“I Walked In And Knew, These Are My People”

Rachel Pardue, co-founder of LOU

The summer before her senior year in high school, Rachel Pardue ’19, attended an entrepreneurship camp at Yale University. Out of 300 students at the camp, 10 had business pitches chosen as projects for the summer. Pardue’s was one of them. That moment was the beginning of her love story with entrepreneurship.

“I caught the entrepreneurship bug,” said Pardue.

A Budding Entrepreneur

After camp, Pardue applied to a business accelerator program at her local university, Louisiana Tech. As the youngest entrepreneur ever to be admitted into the program, she used the opportunity to create her first business: hand-held translation devices to be used in the military.

Fast forward to the college search process, and Pardue was invited to Babson to interview for a scholarship through the Center for Women’s Entrepreneurial Leadership (CWEL).

“I did the weekend overnight stay, and in that one night I met so many other people just like me,” said Pardue. “I had never experienced anything like it.”

She was able to meet the current members of E-Tower, the entrepreneurship-focused, special-interest community on campus.

“I thought: these are my people—this is my place,” said Pardue.

Blooming at Babson

Her entrepreneurial background served Pardue well as a first-year student, jumping right in to her Foundations of Management and Entrepreneurship (FME) course. She remembers the experience as being rewarding and integral to her growth as an entrepreneur. “We decided to make our business structure flat,” said Pardue. “We were all able to own the parts of the business we were passionate about.”

She didn’t forget about E-Tower, either. She moved into the living community her sophomore year and held the position of president in 2017. “It was a full-time job,” said Pardue. “It is where I learned to build communities within an organization, while also supporting outside relationships.”

Pardue credits her experience as E-Tower president for preparing her to lead her own company. “In that role, you have all the responsibilities of a CEO.”

“I thought: these are my people—this is my place.”

Rachel Pardue ’19

LOU: Born at Babson

In her junior year, Pardue spent a semester at Babson’s San Francisco campus. A class project with fellow E-Tower resident Kyle Lawson ’18 challenged the two to solve a problem. Pardue’s inspiration for the project came from her personal life.

“Every time I went over to my grandparents’ house, they would ask me to teach them how to use their computer,” said Pardue. “One time, they wanted me to show them how to write ‘Happy Birthday’ to my Aunt Lou on Facebook.”

This is when the idea for LOU was born—an interactive software that walks users through different computer programs, just as Pardue had done for her grandparents.

“Babson encouraged us to figure out the cheapest and quickest way to test our idea,” said Pardue. She and Lawson built LOU on HubSpot, launching with 10 interactive tutorials, available via Chrome extension. After HubSpot noticed, and reached out to the co-founders, they realized they had a different opportunity on their hands: LOU was really a B2B product.

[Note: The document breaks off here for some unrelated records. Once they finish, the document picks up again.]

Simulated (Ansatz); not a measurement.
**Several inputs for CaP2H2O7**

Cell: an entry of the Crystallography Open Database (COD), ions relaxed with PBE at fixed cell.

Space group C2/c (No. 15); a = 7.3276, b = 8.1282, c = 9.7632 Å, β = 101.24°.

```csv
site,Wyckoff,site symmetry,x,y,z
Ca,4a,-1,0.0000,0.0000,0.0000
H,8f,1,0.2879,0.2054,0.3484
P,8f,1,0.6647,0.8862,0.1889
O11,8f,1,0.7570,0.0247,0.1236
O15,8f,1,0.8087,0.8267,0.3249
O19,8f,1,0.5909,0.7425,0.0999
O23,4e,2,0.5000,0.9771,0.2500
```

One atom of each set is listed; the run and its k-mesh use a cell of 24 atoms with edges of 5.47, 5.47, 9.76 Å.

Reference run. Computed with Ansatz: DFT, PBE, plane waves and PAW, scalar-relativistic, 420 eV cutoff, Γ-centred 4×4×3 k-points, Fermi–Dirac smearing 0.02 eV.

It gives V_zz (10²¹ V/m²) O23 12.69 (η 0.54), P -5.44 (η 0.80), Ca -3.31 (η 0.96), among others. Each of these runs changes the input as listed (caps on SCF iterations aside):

As she has continued to successfully pitch LOU across the country and build the business while remaining a full-time student, Pardue is grateful for the support Babson has given her. “The staff at The Blank Center are angels,” she says. “From the different Launch Pad programs, to the mentoring sessions, to Debi Kleiman’s connections in the ecosystem, they have opened so many doors for us.”

“Rachel has a magnetic quality, she’s smart, driven, thoughtful and creative,” says Kleiman, executive director of The Arthur M. Blank Center for Entrepreneurship. “She balances an insightful curiosity with a big dose of bold, make-it-happen attitude, and I love working with her.”

A Bright Future

With Commencement around the corner, Pardue is going all in on growing LOU. “We are currently trying to decide between raising money or an accelerator,” said Pardue. “We are working on a Boston-based pilot, hoping to have five companies on by May.”

“Babson taught me that it is much better to have a real problem than to have a solution in search of a problem,” said Pardue. “At the end of the day, if you are passionate about solving this problem for these people—you will get there.”